Eisner is under fire from two former board members, including company founder Walt Disney's nephew Roy Disney, who resigned earlier this week, who have mounted a campaign to oust Disney's chairman and chief executive, claiming he is doing a poor job.
"I would back him entirely," said Pati Slesinger, whose family firm Stephen Slesinger Inc. is suing Disney in a bitter, 12-year legal battle with Pooh at its center.
In an interview with Reuters, she said the Disney culture was flawed, but that Eisner could not be blamed.
In fact, she called a late summer lunch with the Disney chairman "constructive," and she even complimented him.
"He is an incredibly dynamic business leader," she said.
Slesinger said she sat down with Eisner in a confidential meeting set up without each side's high-priced lawyers.
She declined to comment on the specifics of her discussion, citing a confidentiality agreement.

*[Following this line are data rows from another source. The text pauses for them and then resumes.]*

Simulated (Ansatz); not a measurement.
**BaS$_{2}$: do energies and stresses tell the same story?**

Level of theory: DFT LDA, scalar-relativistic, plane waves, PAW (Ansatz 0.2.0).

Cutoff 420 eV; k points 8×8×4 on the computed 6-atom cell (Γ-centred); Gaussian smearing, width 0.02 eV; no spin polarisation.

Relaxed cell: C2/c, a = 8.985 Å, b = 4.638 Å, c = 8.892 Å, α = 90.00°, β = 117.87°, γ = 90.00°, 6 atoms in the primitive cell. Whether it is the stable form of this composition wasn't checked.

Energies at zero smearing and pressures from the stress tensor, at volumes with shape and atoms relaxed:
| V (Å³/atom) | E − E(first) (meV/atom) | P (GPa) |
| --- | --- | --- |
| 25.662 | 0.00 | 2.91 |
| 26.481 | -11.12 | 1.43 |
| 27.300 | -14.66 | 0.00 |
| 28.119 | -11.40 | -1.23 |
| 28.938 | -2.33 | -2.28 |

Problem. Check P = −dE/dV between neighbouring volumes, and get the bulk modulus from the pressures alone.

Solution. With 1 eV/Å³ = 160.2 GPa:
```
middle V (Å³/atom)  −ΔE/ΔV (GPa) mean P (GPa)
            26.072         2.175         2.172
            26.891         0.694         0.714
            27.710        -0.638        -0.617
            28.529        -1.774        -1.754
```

A Disney spokesman declined to comment on any meeting, but did say, "The posture we always take is to look for principled solutions to business disputes."
The meeting was the first between the two, despite previous attempts by Slesinger to talk with Eisner, Slesinger said.
Slesinger's father acquired the U.S. merchandise rights to storybook bear Winnie the Pooh in 1930 from British author A.A. Milne and later struck a merchandising deal with Disney.
But in 1991, she went to court claiming Disney was underpaying her. Specifically, she claims Disney owes her royalties on sales of items like Pooh videocassette tapes and not just products like pajamas. Disney disputes her claim.
She said she saw eye-to-eye with Eisner on at least one subject -- the possibility of a nonprofit Winnie the Pooh foundation. But she promised to continue the legal battle after a change in lawyers this week,
"We are in an adversarial posture here," she said.
Slesinger's company has just hired Johnnie Cochran, the lawyer known for successfully defending former football star O.J. Simpson on double-murder charges.